The two key methods I use to manage behaviour are modelling of appropriate behaviour and natural consequences.
Too often I seem to encounter adults that present opinions that imply children are naturally malevolent and not just small human beings. Unfortuately and ironically this ideas is prevalent amongst adults working in the mainstream education system. I have lost count of the number of times colleagues have talked of children with an ‘us versus them’ mentality. The ‘do as I say, not as I do’ approach is not an appropriate way of securing and developing appropriate behaviours. When it does work it is typically because the child fears the consequences that will be imposed on them by the adult if they do not comply and display the desired behaviour.
Modelling behaviour, as the name implies, consists of imitating the behaviour we would like the child to acquire. Children reflect what is around them, it’s that simple. This is summarised nicely in the poem Children Learn What They Live by Dorothy Nolte.
If children live with criticism, they learn to condemn.
If children live with hostility, they learn to fight.
If children live with fear, they learn to be apprehensive.
If children live with pity, they learn to feel sorry for themselves.
If children live with ridicule, they learn to feel shy.
If children live with jealousy, they learn to feel envy.
If children live with shame, they learn to feel guilty.
If children live with encouragement, they learn confidence.
If children live with tolerance, they learn patience.
If children live with praise, they learn appreciation.
If children live with acceptance, they learn to love.
If children live with approval, they learn to like themselves.
If children live with recognition, they learn it is good to have a goal.
If children live with sharing, they learn generosity.
If children live with honesty, they learn truthfulness.
If children live with fairness, they learn justice.
If children live with kindness and consideration, they learn respect.
If children live with security, they learn to have faith in themselves and in those about them.
If children live with friendliness, they learn the world is a nice place in which to live.
I am in firm agreement with author Alfie Kohn that both punishments and rewards are ways of manipulating behaviour that destroy the potential for real learning. I believe children learn far better through experience of natural consequences – anything that happens naturally, with no adult interference. When you stand in the rain you get wet.
When children behave poorly or make poor choices avoid lecturing them. In the entire history of humankind I do not think anyone has every responded positively to the phrase “I told you so”. Show empathy for the situation they are in – “You’re soaking wet, that must be uncomfortable”. Validate their feelings – “It sounds like that must have been upsetting”. Offer suggestions that may help but don’t rescue them – “Standing close to the fire would warm and dry you.”
There are some situations when natural consequences are obviously not appropriate. A child wanting to jump from a significant height should not be allowed to experience the natural consequences for example. Natural consequences should not interfere with the rights and safety of others, a child should not be allowed to throw stones at another child for example. Care should also be exercised as some children will not perceive the long term consequences of certain actions like not brushing the teeth or regularly eating junk food. It would be appropriate to allow the natural consequences of these types of action.

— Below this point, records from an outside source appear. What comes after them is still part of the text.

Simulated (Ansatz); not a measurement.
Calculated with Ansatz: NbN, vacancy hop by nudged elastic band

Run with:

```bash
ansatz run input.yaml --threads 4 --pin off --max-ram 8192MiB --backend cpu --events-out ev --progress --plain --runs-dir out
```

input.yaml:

Intrinsic motivation refers to behaviours that are carried out in order to achieve an internal reward rather than some external reward. Activities are considered to be intrinsically motivated if they are performed because the individual enjoys them or has an interest in them and wants to be better at or learn more about them. This is in contract to extrinsic motivation in which actions are performed in order to earn an external reward or to avoid punishment of some form.
Intrinsically motivated activities create positive emotions for the individual and create give a sense of meaning, progress or competence. It is widely believed that people learn and develop far more and far more effectively when intrinsically motivated.
The child led approach to forest school where children are free to opt in and out of activities supports participation in intrinsically motivated activities. This approach is far more likely to support positive behaviour and children have no need to protest or rebel against activities that are not interested in taking part in.
This child led approach does not devolve the leader of responsibility. It is the job of the forest school leader to provide opportunities that provide:
- Challenge: Activities should be planned that provide an achievable level of challenge to learners. Too easy and they will achieve little reward for completion. Too difficult and you risk negative impact on self confidence. Activities should be planned so they can be adapted on the fly to provide an appropriate challenge.
- Curiosity: Sessions should be planned with a variety of activities and experiences and in a way that supports different learning styles. This will increase the chance of something in the session grabbing the curiosity of the learner.
- Control: All people, children included, want control over themselves and their environment. Ensuring learners are listened to and allowing children to take ownership of sessions supports a feeling of control.
- Cooperation and Competition: Offer opportunities for learners to work together in pairs or groups both in co-operation with each other and in competitive games and activities where they are able to compare their own performance to that of others.
- Recognition: Learners enjoy having their achievements recognised by others. Positive feedback and celebrating successes can increase internal motivation.